When college ended, I was relieved to be done with mean girls. You know, the ones at parties who made sure they weren’t going to talk to you and flat out ignored you in class because they were so “cool.” I thought this behavior was something people grew out of.
At the age of 40 though, I have found this to be untrue.
It’s amazing to watch women in a professional group become a pack of piranhas when jealousy and uncertainty are involved. Recently, I shared an achievement with a professional group that I was so excited about, that truthfully, I have wanted to achieve my whole life. A big milestone for me. The group as a whole was very excited and had kind words, but of course there was one person who wanted to know how I worked that deal. Instead of sharing congratulations on my achievement — one which I had worked so hard on — she was questioning how on earth I could have landed the deal without some special in. In this same profession, I have seen other women try to put others out of business, outright steal ideas and make them cry. And for what? None of that makes advances in one’s career.

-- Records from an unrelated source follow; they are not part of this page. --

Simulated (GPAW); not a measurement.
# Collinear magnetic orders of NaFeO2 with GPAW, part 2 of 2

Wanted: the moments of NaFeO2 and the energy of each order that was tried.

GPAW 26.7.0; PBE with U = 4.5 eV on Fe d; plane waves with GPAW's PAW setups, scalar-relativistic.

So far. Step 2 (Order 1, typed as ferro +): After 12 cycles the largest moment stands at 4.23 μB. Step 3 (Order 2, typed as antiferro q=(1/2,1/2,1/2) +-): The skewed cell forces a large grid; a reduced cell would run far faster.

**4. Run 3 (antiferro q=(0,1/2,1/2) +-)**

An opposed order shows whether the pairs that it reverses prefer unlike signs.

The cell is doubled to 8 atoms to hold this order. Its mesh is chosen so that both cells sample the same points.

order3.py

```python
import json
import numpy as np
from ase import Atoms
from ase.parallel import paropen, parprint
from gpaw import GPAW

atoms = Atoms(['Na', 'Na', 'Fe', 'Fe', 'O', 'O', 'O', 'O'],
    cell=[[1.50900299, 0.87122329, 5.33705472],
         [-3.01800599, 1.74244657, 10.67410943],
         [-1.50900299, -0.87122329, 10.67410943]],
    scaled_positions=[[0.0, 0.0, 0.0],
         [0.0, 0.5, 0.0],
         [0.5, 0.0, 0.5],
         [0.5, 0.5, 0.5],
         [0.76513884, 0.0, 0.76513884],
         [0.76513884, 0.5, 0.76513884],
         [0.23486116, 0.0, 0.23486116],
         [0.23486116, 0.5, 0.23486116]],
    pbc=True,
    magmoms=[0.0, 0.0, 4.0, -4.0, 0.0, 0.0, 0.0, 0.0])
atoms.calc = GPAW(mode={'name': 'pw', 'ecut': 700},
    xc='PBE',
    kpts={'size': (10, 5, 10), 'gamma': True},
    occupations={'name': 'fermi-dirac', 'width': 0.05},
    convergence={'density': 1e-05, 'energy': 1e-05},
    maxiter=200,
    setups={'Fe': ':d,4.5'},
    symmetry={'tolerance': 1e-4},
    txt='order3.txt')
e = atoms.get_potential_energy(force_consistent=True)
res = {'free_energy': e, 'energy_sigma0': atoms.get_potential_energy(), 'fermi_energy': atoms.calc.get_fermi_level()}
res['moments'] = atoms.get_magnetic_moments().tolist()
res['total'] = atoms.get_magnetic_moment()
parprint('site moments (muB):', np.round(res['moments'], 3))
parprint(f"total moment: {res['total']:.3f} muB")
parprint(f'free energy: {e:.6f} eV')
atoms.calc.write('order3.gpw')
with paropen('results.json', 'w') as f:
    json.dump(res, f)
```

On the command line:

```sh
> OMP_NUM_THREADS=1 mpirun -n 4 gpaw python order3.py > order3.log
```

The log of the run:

At the practice field, I see moms who don’t welcome new moms that weren’t a part of the original team. Exclusion at school functions because they aren’t involved as they want to be because their job won’t let them. The worst mean girl behavior is when kids are involved and they get excluded from birthday parties and special events. Being exclusive doesn’t make you cool at any age and it doesn’t set an example for children either.
Being kind is free and we should spread kindness everywhere like confetti. Bullies at any age are unacceptable. So let’s make a promise to talk to those who are sitting alone in the stands at practice and school, encourage those in our professional circle and to lead by example.